Reduce, Reuse...and then Recycle

Recently some members of Alter Eco’s team had the opportunity for a behind-the-scenes tour of our hometown municipal waste facility: San Francisco’s Recology. Waste is something we think about all the time here at Alter Eco as we consider the impact our business has on our precious planet. Our responsibility doesn’t end at the shelf, we are currently transitioning all of our packaging to be fully compostable, starting with our chocolate truffles. Getting it right means having a full understanding of the life of our packaging, all the way down to its final resting place. 

 

 

When we began the tour, we were prepared to be impressed with how many tons San Francisco recycles of various commodities, how much is diverted to landfill, and (hopefully) to be able to see our city's famous compost program in action. We walked away with much deeper impact.

Recology has a very impressive scope of items it will collect from its customers: from clothes to food waste to #1-#7 plastics. We were there to see what happened to packages like ours: flexible plastic (PE and soon to be compostable) as well as the truffle wrappers.

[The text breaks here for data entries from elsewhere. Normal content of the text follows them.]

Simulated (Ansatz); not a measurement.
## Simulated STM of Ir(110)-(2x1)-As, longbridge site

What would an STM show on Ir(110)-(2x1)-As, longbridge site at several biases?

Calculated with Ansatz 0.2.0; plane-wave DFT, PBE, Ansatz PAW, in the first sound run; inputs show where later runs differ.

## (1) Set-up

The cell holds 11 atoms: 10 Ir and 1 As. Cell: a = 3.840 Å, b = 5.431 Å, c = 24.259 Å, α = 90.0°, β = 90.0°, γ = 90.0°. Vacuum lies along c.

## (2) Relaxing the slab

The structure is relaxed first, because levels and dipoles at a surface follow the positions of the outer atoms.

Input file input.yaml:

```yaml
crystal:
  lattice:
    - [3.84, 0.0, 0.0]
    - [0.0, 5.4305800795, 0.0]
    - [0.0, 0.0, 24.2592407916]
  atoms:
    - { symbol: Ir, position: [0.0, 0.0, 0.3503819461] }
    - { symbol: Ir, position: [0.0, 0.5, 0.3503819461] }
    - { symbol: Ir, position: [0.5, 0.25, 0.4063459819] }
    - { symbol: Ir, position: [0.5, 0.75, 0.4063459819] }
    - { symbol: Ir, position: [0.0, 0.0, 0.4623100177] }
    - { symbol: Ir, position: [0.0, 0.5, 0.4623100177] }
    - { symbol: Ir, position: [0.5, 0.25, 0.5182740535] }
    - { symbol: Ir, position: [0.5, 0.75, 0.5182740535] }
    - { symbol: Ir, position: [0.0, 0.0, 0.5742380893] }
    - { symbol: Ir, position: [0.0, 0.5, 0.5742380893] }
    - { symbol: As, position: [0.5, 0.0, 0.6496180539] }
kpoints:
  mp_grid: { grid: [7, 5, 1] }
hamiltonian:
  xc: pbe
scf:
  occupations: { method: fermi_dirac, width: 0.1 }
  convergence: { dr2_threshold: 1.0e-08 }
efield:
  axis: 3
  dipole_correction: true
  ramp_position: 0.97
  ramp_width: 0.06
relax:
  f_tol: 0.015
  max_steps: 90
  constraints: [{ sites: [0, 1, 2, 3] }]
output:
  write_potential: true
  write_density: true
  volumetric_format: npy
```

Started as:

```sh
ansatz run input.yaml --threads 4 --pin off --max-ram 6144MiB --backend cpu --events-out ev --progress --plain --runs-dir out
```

 As we marched toward the sorters, we had to pass through canyons of bundled cardboard, office paper, plastic jugs, and plastic bottles. The canyons went on and on and on, far past the eye could reach. All of these canyons at 700 tons per day, are sent over to Asia to be recycled or downcycled into new products. That’s right. Your Amazon boxes, almond milk cartons, and laundry jugs go back across the ocean in container ships to be turned into products like carpet padding and insulation. There is no market here on the west coast for recycled corrugated or plastic. The feeling of being there was literally like being in a tomb of our own consumerism. Do we really need the convenience of Amazon, and their double packaging for one or two items? What can we do about that?

Back inside the sorting facility, we watched like giddy kids as all kinds of bottles and paper seemed to float on air - which they did as a part of the sorting process. The belts moved up, away from gravity, with the different density plastics falling into the right bins. It was all so efficient! When we moved our focus from watching the dancing paper we noticed the machines were becoming more and more covered in plastic: plastic bags, drycleaning bags, bread bags, pouches. The flexible plastic was slowly gumming up the gears making it difficult for the sorting machines to do their job. What was that plastic doing there?

 

 

Flexible plastic currently cannot be collected curbside. It is unable to be sorted as the rest of our waste is so it becomes an enormous and expensive nuisance. Recology has a shift dedicated to removing plastic from these machines. An entire shift! The proper place for bags is unfortunately landfill- the black bin.

 

We are so excited for the upcoming launch of our compostable pouches for quinoa this year. In an instant, millions of plastic pouches we sell our quinoa in will be removed from this wasteful waste stream to a more useful place: compost heaps which can be used by farmers. Stay tuned for more news about our transition to compostable pouches in the upcoming months.

P.S.  Did you know? Milk and ice cream cartons go in the compost bin, not the recycling bin!